The Summary page is the #1 reason your buyer will engage with and invite other stakeholders to your Accord.

Think of your Summary as a running doc where you'll add information gained during discovery and throughout the sales process. You'll align with your buyer on their pain points and how your solution solves that pain, arming them with the necessary information to sell on your behalf.

a) The Summary should tell a compelling story about the value your solution can bring to the customer.

b) Your champion should be excited to share it with their senior leadership.

c) It should answer all the questions your champion will need answered when sharing this information with their team, while still being concise (try to keep it one page or less).

 

3. Create a Recommended Timeline

It's important to uncover a compelling event and do a work-back plan with every customer, so you can control the deal or implementation timeline.

a) Pick a milestone (usually the day the customer gets to value).

b) Work backwards and assign relative dates to key steps in each stage leading up to the milestone.

 

4. Guide your customer to value, not their signature

Your customer doesn’t care about signing the deal – they care about solving their problems.

a) Orient your Mutual Action Plan around a go-live, value, or success date, not a close date!

b) Even if you’re not handing off the MAP to your CS team, include an onboarding or implementation stage so your buyer can see what the post-sale process includes.

 

5. Assign an owner to every step

While many stakeholders will be involved in the deal, you are making a commitment with your champion, and holding them accountable.

a) Most steps should be owned by you (the AE / CSM).

b) The rest should be owned by the champion.

 

6. Organize & share helpful resources

Along with the Summary, Resources are a common reason buyers will engage with your Accord. Make life easy for them by centralizing everything they need in the Resources tab.

a) Include every resource to be shared during the process.

b) Organize resources into folders based on resource type.

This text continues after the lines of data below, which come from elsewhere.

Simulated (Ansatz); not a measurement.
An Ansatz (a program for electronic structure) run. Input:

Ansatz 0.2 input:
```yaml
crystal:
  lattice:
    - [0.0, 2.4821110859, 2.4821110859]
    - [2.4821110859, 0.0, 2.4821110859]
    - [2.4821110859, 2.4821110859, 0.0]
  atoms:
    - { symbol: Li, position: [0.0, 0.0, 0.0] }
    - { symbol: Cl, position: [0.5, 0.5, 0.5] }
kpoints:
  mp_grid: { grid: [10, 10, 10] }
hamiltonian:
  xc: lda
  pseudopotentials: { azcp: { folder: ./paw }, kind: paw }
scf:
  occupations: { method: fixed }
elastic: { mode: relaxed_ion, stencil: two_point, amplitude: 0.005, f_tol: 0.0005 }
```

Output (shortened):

c) Pin the most important resources & folders to the top. (Tip: this may change throughout your deal or implementation.)

d) Connect resources to the steps where they belong.

Reminder: you’ll also get notified when buyers access resources in Accord!

 

7. Define key stakeholders

Use the Team tab in Accord to uncover all the stakeholders who need to be involved for the deal or implementation to go successfully.

a) Represent the stakeholders who need to be involved by creating placeholders for them.

b) Refer to stakeholders by their title within the organization or their role within the deal (eg. CRO vs Exec Sponsor).